This weekend, I decided to undertake the all-consuming mission of trying to find the perfect DIY book nook kit to invest my free time in. Naturally, this required a deep dive into the rabbit hole of various online reviews.
The most helpful ones were ultra detailed, including over three paragraphs describing the entire experience. They included tips and workarounds for issues they found (for example, wood glue to hold the miniature staircase together) or a clear explanation on what was wrong with it. They also included pictures of the product in the unfinished stage and even the instruction manual.Those reviews certainly succeeded at boosting credibility and felt like a recommendation from someone who had already undertaken this journey.

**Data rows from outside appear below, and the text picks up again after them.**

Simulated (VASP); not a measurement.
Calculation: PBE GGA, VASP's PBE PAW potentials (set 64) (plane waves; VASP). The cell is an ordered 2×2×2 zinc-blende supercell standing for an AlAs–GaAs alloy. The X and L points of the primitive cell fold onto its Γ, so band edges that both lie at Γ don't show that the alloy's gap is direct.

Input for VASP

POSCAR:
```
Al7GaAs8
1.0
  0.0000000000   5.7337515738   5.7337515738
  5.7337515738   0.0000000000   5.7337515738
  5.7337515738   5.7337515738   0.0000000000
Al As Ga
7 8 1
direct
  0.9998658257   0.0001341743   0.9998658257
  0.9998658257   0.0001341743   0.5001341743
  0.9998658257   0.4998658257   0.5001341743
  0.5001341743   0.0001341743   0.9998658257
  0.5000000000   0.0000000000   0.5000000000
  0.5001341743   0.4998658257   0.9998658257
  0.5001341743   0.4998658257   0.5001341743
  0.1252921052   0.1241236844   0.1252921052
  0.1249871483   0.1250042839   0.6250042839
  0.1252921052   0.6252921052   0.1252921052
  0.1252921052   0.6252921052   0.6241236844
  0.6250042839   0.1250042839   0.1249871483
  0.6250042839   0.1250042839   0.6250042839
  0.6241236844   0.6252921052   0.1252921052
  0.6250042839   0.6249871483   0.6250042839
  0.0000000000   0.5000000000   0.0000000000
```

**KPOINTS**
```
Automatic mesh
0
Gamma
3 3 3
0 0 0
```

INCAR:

Now onto the slightly amusing at first glance but not very-helpful ones, featuring one liners like “I would throw this straight into the garbage”, confused one star reviews with “Bought by accident” or just lines of random alphabets and emojis.
Even if you’re dissatisfied by the product and don’t want to invest any more thought, once you choose to write a review, you’re already investing more time anyway. You may as well be more specific and stop others from falling into the same trap you did. What exactly was great about the product, or what was wrong with it?
Specificity helps manufacturers, creators and prospective buyers alike, while meaningless reviews ruin the product’s cumulative score, which really isn’t fair to someone who might’ve spent countless hours perfecting their product. It’s like you leave the fate of your GPA in someone else’s hands and they’ve already managed to wreck it for fun.
I wasn’t on the hunt for a flawless five stars book nook and frankly I wouldn’t trust that, given the amount of false reviews out there. I just wanted proof that it can actually be built before I’m halfway through and realize there’s something wrong.
Which is exactly what happened to a handful of people. Most kits range from seven to twelve hours of effort so the motivation to write a review if something goes wrong with it is understandable. After all, it wasted your time, money and expectations.
Reading all those reviews also made me realize that I need to start reviewing products I like more. I don’t want to fall into the trap of only looking at mistakes. Good things deserve recognition too, not just something that’s rage baited you into speaking up. A review doesn’t have to be five stars to be valuable, it just needs to answer the “should I?” or “should I not?” for others.